X thread response | June 9, 2026
Six link cartpole lab.
A live browser sketch of the six link cartpole problem, plus a Modal GPU policy checkpoint and the training notes needed for the full reinforcement learning reproduction.
Episode 1
0
Links
Mode
Rebuild target
- Observation: cart x, cart velocity, six link angles, six angular velocities.
- Action: start with a small force set, then test continuous cart force.
- Reward: upright chain, centered cart, low angular velocity, survival time.
- Curriculum: solve one link, then two, then mixed one to six link episodes.
- Randomization: mass, force magnitude, initial angle, episode horizon.
- Evaluation: held out seeds, impulse recovery, lower link transfer, failure map.
What the X thread says
- Yacine posted the six pendulum cartpole solve at 00:50 UTC on June 9, 2026.
- He said the run used PufferPPO, MuJoCo Warp, several RTX 4090s, and a Puffer minGRU policy near one million parameters.
- The working trick was not just model size. It was environment speed, reward shaping, thousands of hyperparameter experiments, and randomized episode length.
- Later that day he posted a MuJoCo Playground reproduction at 120k steps per second, 200 million steps, and 27.8 minutes of training.
Implementation status
Modal-trained CEM checkpoint deployed.
The canvas runs a lightweight coupled physics approximation and a checked-in policy trained on Modal L4 with cross-entropy search over a time-basis plus feedback model. This is progress, not the final Yacine-level MuJoCo/PufferPPO solve. The next checkpoint should increase sustained hold time, then move the environment to MJWarp or MJX with PPO and recorded eval videos.
Yacine timeline
Fast baseline
Cartpole in MuJoCo Warp hit 18 million steps per second on some configs, using PufferLib and a large rollout policy batch.
June 4Action and reward pressure
The model was still using five discrete cart forces. He planned to switch action shape, then added stronger upright reward and moved toward curriculum learning.
June 7Scaling pain
He called each extra pendulum super exponential in time to solve, which matches the control literature view of multi link chains as chaotic benchmark systems.
June 9Solve and ablation clue
The final recipe used top scoring hyperparameters from higher compute runs, then randomized episode length once the policy learned the whipping behavior but could not hold it.
Outside checks
- Generalization: commenters asked whether the same policy can handle one through six links and whether the method points toward rope balancing.
- Physics realism: one reply challenged gravity and bar lengths. Yacine answered that gravity was 9.8 and hinge friction was zero.
- Sim to real: replies immediately raised hardware transfer. That should stay a separate gate, not implied by a browser or MuJoCo solve.
- Benchmark comparison: another reply noted that 90k steps per second on a 22 DoF humanoid with domain randomization is not comparable to a no contact cartpole task.
Reconstruction target
Recreate the training flow, not just the clip.
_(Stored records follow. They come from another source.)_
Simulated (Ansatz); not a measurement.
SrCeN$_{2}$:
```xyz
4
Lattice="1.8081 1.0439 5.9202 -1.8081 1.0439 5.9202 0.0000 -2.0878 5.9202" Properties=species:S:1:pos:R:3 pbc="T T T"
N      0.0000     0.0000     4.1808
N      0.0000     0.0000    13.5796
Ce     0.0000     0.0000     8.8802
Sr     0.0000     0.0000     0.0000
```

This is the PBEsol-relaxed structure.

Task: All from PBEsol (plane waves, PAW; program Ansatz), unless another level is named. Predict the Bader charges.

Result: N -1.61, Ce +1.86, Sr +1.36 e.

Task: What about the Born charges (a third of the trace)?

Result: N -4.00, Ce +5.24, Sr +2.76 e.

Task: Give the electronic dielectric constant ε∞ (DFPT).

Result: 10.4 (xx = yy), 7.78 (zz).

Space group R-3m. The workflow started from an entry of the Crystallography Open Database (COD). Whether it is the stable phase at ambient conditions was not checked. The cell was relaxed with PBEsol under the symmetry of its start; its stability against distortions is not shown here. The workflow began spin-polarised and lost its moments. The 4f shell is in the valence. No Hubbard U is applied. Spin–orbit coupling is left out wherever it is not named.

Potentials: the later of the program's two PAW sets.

The artifact to build next is a reproducible repository path: MJCF generator, rollout trainer, sweep config, checkpoint recorder, eval renderer, and a public run ledger. The browser canvas is the readable front door for that work.
Training plan
1. Environment
Start from MuJoCo Playground cartpole, extend the MJCF to one through six serial hinged links, set gravity to 9.8, keep hinge friction at zero for the first reproduction, and save every seed.
2. Reward
Score upright links, low angular velocity, centered cart position, low force cost, survival, and a separate swing up term so the policy learns the whip before the hold.
3. Search
Run PufferPPO with a small MinGRU policy, sweep reward weights, action force set or continuous force, horizon, entropy, curriculum mix, mass, and force magnitude.
4. Gate
Require held out seeds, randomized episode lengths, lower link transfer, impulse recovery, and a visible failure map before calling the reproduction solved.
Research ledger
Multi link pendulums are real benchmarks
Kaheman, Fasel, Bramburger, Strom, Kutz, and Brunton frame the multi arm pendulum on a cart as a benchmark for chaos, system identification, learning, and control.
Chain pendulum dynamics are hard
Lee, Leok, and McClamroch derive equations and control structure for a chain pendulum on a cart, which is the mechanical version behind the six link challenge.
Swing up is different from hold
Inverted pendulum work separates the energy needed to swing up from the smaller corrections needed to stay upright. The six link version needs both behaviors.
MJWarp is the speed lever
MuJoCo Warp is optimized for NVIDIA hardware and large batches of simulation steps, which matches Yacine's claim that environment speed was the unlock.
MuJoCo Playground is the clean base
MuJoCo Playground ships GPU accelerated robot learning environments and has CartpoleBalance examples with PPO and a Warp implementation path.
PufferLib matches the policy clue
PufferLib documents a PPO variant and PufferNet using MinGRU, matching the timeline notes about pufferPPO and a small recurrent policy.
Mechanize angle
Mechanize describes environments and graders as the signal for reinforcement learning and evaluations. The cartpole challenge is the robotics shaped version of that pattern.
Next real training run
Ship the benchmark before chasing the hero video.
The useful artifact is not just a clip. It is a reproducible environment, saved seeds, reward curves, policy checkpoints, and failure cases. That makes the solve inspectable and gives future agents something to improve.